Occlusion Culling

2025

Specifications

Language: C++

Time: 6 Weeks (50%)

Introduction

Occlusion Culling was developed as part of the Specialization course at The Game Assembly. The technique was implemented in our custom engine R.O.S.E. with the goal of improving performance by culling objects that are behind other objects.

Table Of Contents

Description

During the time of our seventh game project at The Game Assembly, we were tasked with finding an area we desired to specialize in by planning and exploring it independently.

I decided to explore Occlusion Culling because it falls directly within my interests of optimization and engine programming. I was intrigued by the idea of culling objects that are behind other objects and how it could help improve the performance for your game when there is simply just a lot of stuff to render. Especially in our case, since our seventh game project takes place within an apartment complex.

The implementation of the technique is based on an article by Nick Darnell on the subject, https://www.nickdarnell.com/hierarchical-z-buffer-occlusion-culling/. I furthermore added batching of occluders, light culling and tested it additionally for culling meshes during the shadow pass for the directional light.

To explain it briefly, the idea is to draw all occluders to a depth buffer that is then downsampled in a number of MipMap levels. This downsampled depth buffer is then used in a compute shader to determine whether the bounding box for a mesh can be seen or not.

Implementation

In-Engine Systems

The first task for me was to figure out how exactly each step would work within our current engine's rendering pipeline. We use double buffered rendering, where we have a thread for all update logic, while rendering runs on the main thread (because of DirectX11 Context). This means that occlusion culling cannot execute in the update thread because it needs access to rendering occluders, downsampling a texture, and dispatching compute shader. Therefore, I created a system in the update thread called OcclusionAssembler that handles queuing up the needed graphic commands for later execution on the main thread.
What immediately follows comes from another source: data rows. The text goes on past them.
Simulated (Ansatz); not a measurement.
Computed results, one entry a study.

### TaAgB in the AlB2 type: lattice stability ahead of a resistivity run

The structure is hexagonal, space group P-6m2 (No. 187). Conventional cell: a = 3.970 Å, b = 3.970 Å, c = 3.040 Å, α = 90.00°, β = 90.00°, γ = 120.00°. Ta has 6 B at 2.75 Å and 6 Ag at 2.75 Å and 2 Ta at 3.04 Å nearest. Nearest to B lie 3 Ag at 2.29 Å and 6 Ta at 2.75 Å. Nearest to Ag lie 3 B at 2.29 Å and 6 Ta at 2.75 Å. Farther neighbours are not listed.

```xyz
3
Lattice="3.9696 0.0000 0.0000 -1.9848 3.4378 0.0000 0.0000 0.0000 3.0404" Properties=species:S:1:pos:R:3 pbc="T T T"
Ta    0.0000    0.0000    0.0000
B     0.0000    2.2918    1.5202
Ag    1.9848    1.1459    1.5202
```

For a mesh to be culled, it must first add itself as an occlusion candidate through the OcclusionAssembler. By sending its bounding box, it will receive an identifier that is saved and can later be used to check if it was culled. The ID is called OcclCandID which simply just contains an index, as well as what occlusion pass it was culled in. Occlusion pass is just an incrementing index to identify which pass it belongs to, i.e., from which camera something was culled from if we have multiple. This index is reset at the start of every frame.

To summarize the pipeline:

Update Thread
- Run is called in the OcclusionAssembler by providing a camera and other data.
  - Enqueues rendering of all occluders in view of camera.
  - Enqueues the downsampling step.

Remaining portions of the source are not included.